What does this mean for you?  We have all sorts of beliefs about the world.  Some of them are the product of a lot of careful thought and consideration.  We’d probably like those beliefs to have a big impact on the way we live our lives.  So, for these beliefs, it is best if we try to think about them in general terms.

On the other hand, we also have beliefs that are not as well considered.  These biases and prejudices can also influence our behavior, but we have less reason to trust them.  In this case, thinking about these beliefs specifically provides more opportunities to allow other events in the world to allow us to influence those beliefs.  Over time, perhaps you can turn these unanalyzed beliefs into ones that you have confidence holding.

Monday, February 6, 2012

Evaluating the actions of others


We make decisions about the characteristics of other people from their actions.  We decide that someone is aggressive if they yell, make rude comments, and try to push people around.  Often, though, a specific behavior is ambiguous.  It is not entirely clear what it signals.  For example, if someone goes skydiving, he might be adventurous or he might be reckless.  How do you decide?

One factor that influences the way you evaluate other people is the concepts you are already thinking about.  That is, if you are already thinking about danger, then that active concept can affect your interpretation of someone’s behavior.  The way this works is a bit complicated, though, as described in a paper in the July, 2010 issue of Personality and Social Psychology Bulletin by Marlone Henderson and Cheryl Wakslak. 

They looked at the effects of active concepts and distance on evaluation of people’s behavior.  Quite a bit of work (some of which I have described in previous entries) suggests that when people think about things that are near to them in space or time, they tend to think about them much more specifically than when they think about things that are far away from them in space or time.  So, if you find out that someone is skydiving in a town nearby, you are more prone to think about the specific aspects of strapping on a parachute and jumping out of a plane than if they are going to skydive in a city far away.  When they are far away, you treat the action abstractly.

Henderson and Wakslak suggested that the concepts you are thinking about are much more likely to have an effect on your evaluation of someone’s actions when you are thinking about their actions specifically than when you are thinking about them only generally. 

In one study, they got people to think about recklessness (which is a negative trait) or adventurousness (which is a positive trait) by having them do a word search puzzle that had lots of words that related to either to being reckless (like dangerous and cautious) or to being adventurous (like exciting and bravery).  After doing the word search people evaluated a person shown in a picture skydiving.  That person was described as either skydiving in a nearby town or across the country. 

When the person was skydiving nearby, then people had a more positive evaluation of them when they were thinking about adventurousness than when they were thinking about recklessness.  Their active concepts had no reliable influence on their evaluations when they person was skydiving far away.   So, active concepts only affect the interpretation of actions when you are thinking about someone specifically. 

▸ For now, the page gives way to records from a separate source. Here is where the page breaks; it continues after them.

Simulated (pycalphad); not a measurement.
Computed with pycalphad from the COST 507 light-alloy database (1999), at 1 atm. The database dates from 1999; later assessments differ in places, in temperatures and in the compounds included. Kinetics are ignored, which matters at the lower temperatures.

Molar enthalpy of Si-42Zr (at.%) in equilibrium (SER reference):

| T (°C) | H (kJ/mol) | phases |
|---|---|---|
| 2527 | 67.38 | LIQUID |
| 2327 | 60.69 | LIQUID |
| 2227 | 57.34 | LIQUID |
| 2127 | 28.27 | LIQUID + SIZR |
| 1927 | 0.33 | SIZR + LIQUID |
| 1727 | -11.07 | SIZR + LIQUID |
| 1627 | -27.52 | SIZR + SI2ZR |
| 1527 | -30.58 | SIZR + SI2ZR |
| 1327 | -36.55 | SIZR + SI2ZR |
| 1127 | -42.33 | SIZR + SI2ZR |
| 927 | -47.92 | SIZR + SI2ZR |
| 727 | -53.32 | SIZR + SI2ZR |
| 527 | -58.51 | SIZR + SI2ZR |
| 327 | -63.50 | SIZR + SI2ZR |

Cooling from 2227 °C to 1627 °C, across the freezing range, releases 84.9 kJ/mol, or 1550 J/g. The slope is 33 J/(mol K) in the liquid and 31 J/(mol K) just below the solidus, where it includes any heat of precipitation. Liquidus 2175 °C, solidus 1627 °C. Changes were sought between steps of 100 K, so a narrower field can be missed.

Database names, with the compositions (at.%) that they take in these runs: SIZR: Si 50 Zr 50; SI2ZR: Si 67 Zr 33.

So what effects your evaluation of someone when they are far away?  Henderson and Wakslak also did a study in which they had people give their general attitude toward another behavior that could be thought of as reckless or adventurous (riding a motorbike).  They found that this general attitude did not affect people’s evaluation of someone motorbiking nearby, but it did have a reliable effect on their evaluation of someone motorbiking far away.  So, when someone is mentally distant from you, then you tend to use your general attitudes to evaluate them.

This research is also related to work on stereotypes.  Stereotypes are a general attitude about a group.  When someone is psychologically distant from you, then you often use your stereotypes to evaluate them.  However, when someone is psychologically close to you, then you tend to evaluate them based on their specific actions.  On the positive side, that means that if you hold a negative stereotype about a group, that will not affect your evaluation of people close to you.  On the negative side, the positive characteristics of people who are close to you and are also part of a stereotyped group will not make you think better of the group in general. 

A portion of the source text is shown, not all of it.